NLRB's Browning Ferris Ruling Could Apply in 'Crazy Ways'
Another bombshell came from the National Labor Relations Board yesterday, when it ruled Browning Ferris Industries qualifies as a “joint employer” alongside one of its subcontractors for the purpose of negotiations with unions. Franchisors are rattled, even though waste management company Browning Ferris isn’t a franchisor, and other recent cases and decisions have gone the other way.
“I think this is a big one,” said Elizabeth Sigety, who heads the franchise group for Fox Rothschild. “The joint employer test is going to a standard that scares the franchise industry, and rightfully so.”
In the past, the standard was around control, she said; that is, does the franchisor exercise direct control over an employment practice, for example. “It’s now kind of a shared decision-making type of standard. If they have input, if they collaborate, if they confer,” a franchisor may be branded a joint employer along with its franchisee, she said.
The labor board wrote in its decision that parent companies should not be absolved of their obligations to workers far down the subcontracting chain. “It is not the goal of joint-employer law to guarantee the freedom of employers to insulate themselves from their responsibility to workers, while maintaining control of the workplace,” the board wrote.
The NLRB has aggressively taken this stance since last August, when it ruled it would
consider McDonald’s as jointly responsible in multiple lawsuits against franchisees. Since then, the definition of joint employer has become a moving target.
“Everybody doesn’t know where the line is. As a lawyer I have a hard time telling my clients what to do,” Sigety said.
Most notable in yesterday’s ruling, Sigety says, is the wording of the minority opinion, in which two members that disagreed with the majority “went through a list of industries that could be affected” by the ruling, “and they listed franchising.”
The number of industries “potentially encompassed within the standard appears to be virtually unlimited,” the minority opinion said.
“I think it’s very broad,” Sigety said about the Browning Ferris ruling. “ You could think of all sorts of crazy ways this could apply, and nobody really knows.”

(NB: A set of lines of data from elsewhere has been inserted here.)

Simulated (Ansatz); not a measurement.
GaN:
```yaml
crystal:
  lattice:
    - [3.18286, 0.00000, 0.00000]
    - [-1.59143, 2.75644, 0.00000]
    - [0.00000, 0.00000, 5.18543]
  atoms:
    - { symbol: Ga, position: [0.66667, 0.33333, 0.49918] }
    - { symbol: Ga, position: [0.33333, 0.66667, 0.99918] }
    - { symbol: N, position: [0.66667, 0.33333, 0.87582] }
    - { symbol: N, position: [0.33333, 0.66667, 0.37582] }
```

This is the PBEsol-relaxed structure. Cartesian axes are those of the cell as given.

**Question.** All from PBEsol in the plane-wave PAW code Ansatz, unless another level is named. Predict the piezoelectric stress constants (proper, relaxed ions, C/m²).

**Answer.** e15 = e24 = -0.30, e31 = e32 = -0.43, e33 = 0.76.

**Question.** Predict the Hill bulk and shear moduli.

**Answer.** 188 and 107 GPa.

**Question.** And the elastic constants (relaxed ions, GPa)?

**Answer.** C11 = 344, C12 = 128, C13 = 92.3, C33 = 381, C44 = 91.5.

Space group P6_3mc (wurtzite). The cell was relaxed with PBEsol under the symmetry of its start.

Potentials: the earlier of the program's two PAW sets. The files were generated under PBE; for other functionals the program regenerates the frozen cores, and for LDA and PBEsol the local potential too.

Confusing the scene, two other recent cases around the joint employer issue were decided in favor of the franchisor, one involving Freshii and another Massage Envy.
The Browning Ferris case grew out of an organizing effort by the Teamsters, which sought to include Browning Ferris at the bargaining table along with Leadpoint Business Services, a subcontractor. A regional director for the NLRB said Browning Ferris did not exert enough control over Leadpoint workers to be considered a joint employer, but the Teamsters appealed. Yesterday’s federal ruling changes that standard.
Business groups including the International Franchise Association and the National Restaurant Association are crying foul, and are considering their next move, including a possible appeal.